Published on December 25, 2017 by Joshua R Monroe

Zondervan, 1989 | 142 pages

A Brief Book Summary from Books At a Glance

By Jordan Atkinson



This book is an antidote for the danger of losing Christmas. Many people either mythologize Christmas or secularize it. Some people mythologize Christmas by making the biblical accounts of Christ’s incarnation into a legend. Others secularize Christmas by making the holiday about anything other than Jesus’ birth. People with a secular mindset toward Christmas may consider it to be mainly about giving gifts, spending time with family and friends, or even indulging in self-luxury. This book seeks to overcome these dangers and reorient Christians to the Christ-centered meaning of Christmas in all its biblical richness. To realize this goal, this book meditates on nine facets of the biblical meaning of Christmas and commends them to its readers.


Table of Contents

1 A Christmas Prophecy
2 Knots on the Family Tree
3 Is the Virgin Birth Really Essential?
4 Joseph and Mary
5 The People Who Missed Christmas
6 God in a Manger
7 Who Were the Wise Men?
8 Born to Die
9 O Come Let Us Adore Him



Chapter 1: A Christmas Prophecy

Christmas originates in OT prophecies of Jesus’ birth, rather than in the Gospel accounts of that event. Isaiah 9:6 is key to Christmas because it makes clear that the one to come would in fact be Immanuel, “God with us.”

Immanuel’s various titles in Isaiah 9:6 make clear that he is no ordinary human; he is God incarnate as a man. Immanuel is fully human; he will come as “a child.” Nevertheless, he is fully divine. The phrase, “a son will be given” indicates that this gift is pre-existent. This is no mere baby conceived by the ordinary means of procreation; rather, this baby is the eternal God made flesh. As God incarnate, he will rule over all the earth. He rules now in the hearts of his people, and when he returns, he will rule physically over all the world.

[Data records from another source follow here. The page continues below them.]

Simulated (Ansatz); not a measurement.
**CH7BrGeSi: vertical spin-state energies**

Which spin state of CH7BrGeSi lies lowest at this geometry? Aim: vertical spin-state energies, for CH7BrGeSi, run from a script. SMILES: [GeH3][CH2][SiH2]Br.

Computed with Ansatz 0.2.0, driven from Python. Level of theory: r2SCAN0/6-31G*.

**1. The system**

Chapter 2: Knots on the Family Tree

Matthew begins his Gospel with Jesus’ genealogy, going all the way back to Abraham. Though readers may be tempted to skip Matthew’s genealogy when conducting Christmas readings, the genealogy of Jesus highlights how God’s grace was active throughout Israel’s history as God was preparing to fulfill his promise of a Messiah. Most ancient genealogies mention. . .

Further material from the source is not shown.